Malian designer Cheick Diallo’s impeccable furniture and objects challenge common perceptions of African design with their mix of ancient wisdom and contemporary sensibility. A creative risk-taker, Cheick trained as an architect at the Ecole d’Architecture de Normandie in France and there he discovered design, enrolling in the furniture design course at the Ecole Nationale Supérieure de Création Industrielle (ENSCI) in Paris from 1992 to 1994. During this time, his Ifen lamp and Rivale chair earned him top honours from the Museum of Decorative Arts in Paris.
Cheick returned to his home city of Bamako to establish his studio, deciding from the start to restrict himself to working only with local materials and artisanal skills. He and his team of craftsmen produce furniture and objects of impeccable finish that play ambiguously with the notion of luxury, manufacturing objects from everyday detritus – from bottle tops to fishing wire to old tyres. He has become renowned for his elegantly curved seats made from woven and knotted colourful nylon thread.

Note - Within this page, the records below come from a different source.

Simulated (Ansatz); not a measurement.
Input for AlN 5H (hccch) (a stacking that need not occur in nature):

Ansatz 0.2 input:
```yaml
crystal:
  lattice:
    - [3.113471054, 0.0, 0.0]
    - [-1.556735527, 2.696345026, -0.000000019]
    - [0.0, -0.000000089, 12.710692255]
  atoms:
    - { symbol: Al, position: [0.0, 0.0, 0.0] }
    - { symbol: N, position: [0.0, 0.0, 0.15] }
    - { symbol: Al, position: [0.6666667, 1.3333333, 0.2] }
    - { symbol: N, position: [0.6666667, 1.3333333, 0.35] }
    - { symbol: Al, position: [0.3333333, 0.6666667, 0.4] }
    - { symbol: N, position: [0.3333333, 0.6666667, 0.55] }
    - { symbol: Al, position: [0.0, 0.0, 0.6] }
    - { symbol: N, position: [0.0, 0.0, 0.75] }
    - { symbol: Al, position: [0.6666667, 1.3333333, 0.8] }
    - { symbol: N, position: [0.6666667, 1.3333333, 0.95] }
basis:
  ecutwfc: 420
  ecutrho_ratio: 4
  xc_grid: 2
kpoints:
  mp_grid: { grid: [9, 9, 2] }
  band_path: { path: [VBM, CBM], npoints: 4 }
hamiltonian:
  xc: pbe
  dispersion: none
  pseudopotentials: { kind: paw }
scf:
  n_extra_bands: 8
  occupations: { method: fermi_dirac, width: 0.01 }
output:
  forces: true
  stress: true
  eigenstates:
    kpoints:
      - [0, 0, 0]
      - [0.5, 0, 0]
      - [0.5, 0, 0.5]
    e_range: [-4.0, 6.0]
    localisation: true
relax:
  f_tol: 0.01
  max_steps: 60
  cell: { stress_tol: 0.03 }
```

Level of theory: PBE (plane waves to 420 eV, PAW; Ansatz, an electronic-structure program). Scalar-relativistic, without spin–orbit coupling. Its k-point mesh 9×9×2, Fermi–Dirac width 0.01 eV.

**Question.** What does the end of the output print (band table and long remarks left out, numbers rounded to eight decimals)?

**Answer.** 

Over the past 20 years he has become a major figure, and is often cited as the first person to develop conceptual design in an African context. He has exhibited extensively all over the world, including the Hayward Gallery in London, the National Centre for Art and Culture Georges Pompidou in Paris, Kunst Palace in Düsseldorf, and a 2012 solo show at the Museum Mandet in France. His work was included in the Vitra Museums’ exhibition “Making Africa: A Continent of Contemporary Design” and in “AfricaRemix” at the Johannesburg Art Gallery and the Mori Art Museum in Tokyo. He has exhibited with Southern Guild at Design Miami/ Basel and Design Miami.